Housing Repairs: Should My Landlord Sort Them?

It’s a fact of life that buildings wear down over time, and that occasionally repair work needs to be carried out.

If you’re living in rented accommodation, you might be uncertain whether it’s your job to fix a particular problem, or whether that duty should fall upon your landlord.

What does my Landlord have to fix?

Your landlord has a duty to ensure that your home is fit for human habitation. Generally, speaking, anything that concerns the structure of the property, and the outer envelope (a collective term for all of the bits that keep the elements out), is the duty of the landlord. The same applies to any utilities.

If your roof is leaking, or the locks on the doors need to be changed, or the boiler needs to be serviced, it’ll be your landlord’s job to make the necessary calls and arrange for the work to be done. Typically, repairs should be carried out in the daytime, and you should get at least twenty-four hours notice, so that you can adjust your schedule to fit the visiting tradesperson.

There’s a slight condition attached here, in that the landlord needs to be aware of the problem if they’re going to take action.

If you’ve advised your landlord that a problem needs to be fixed, and they still haven’t taken action, then it might be time to make a claim against them. Housing disrepair claims are a last resort, however – only once you’ve attempted to take reasonable steps to resolve the problem outside of the court should you consider pursuing this course of action.

What do tenants have to do?

Changes with smaller household items are usually the responsibility of the tenant. It is impractical for a landlord to have to intervene every time a light-bulb needed to be changed. Changing fuses might also fall into this category.
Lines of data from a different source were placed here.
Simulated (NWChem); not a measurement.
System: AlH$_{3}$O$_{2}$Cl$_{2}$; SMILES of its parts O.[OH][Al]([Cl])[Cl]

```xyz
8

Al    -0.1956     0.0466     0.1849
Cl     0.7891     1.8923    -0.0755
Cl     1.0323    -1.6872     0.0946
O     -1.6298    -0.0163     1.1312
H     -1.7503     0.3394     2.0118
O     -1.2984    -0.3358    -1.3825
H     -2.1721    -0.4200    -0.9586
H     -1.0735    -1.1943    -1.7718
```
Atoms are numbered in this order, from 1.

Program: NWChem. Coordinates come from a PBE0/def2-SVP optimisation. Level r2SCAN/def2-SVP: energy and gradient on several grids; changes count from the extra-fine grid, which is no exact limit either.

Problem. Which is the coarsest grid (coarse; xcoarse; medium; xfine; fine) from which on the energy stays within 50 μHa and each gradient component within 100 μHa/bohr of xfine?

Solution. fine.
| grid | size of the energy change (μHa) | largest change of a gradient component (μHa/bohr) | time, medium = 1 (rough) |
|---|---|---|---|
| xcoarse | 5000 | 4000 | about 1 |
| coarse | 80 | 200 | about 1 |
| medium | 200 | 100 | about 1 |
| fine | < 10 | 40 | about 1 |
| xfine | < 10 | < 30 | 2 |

As a tenant, you have a duty to keep the property in good condition. That means not using fixtures and fittings in the wrong way. If you empty a panful of rendered fat down the sink, and it subsequently becomes blocked, then you can’t hold your landlord responsible.

You’re also responsible for keeping the house clean and tidy, and ensuring that any visitors you have over are similarly diligent. You’re responsible for the behaviour of anyone you invite over for a house-party, so make sure that you’re careful.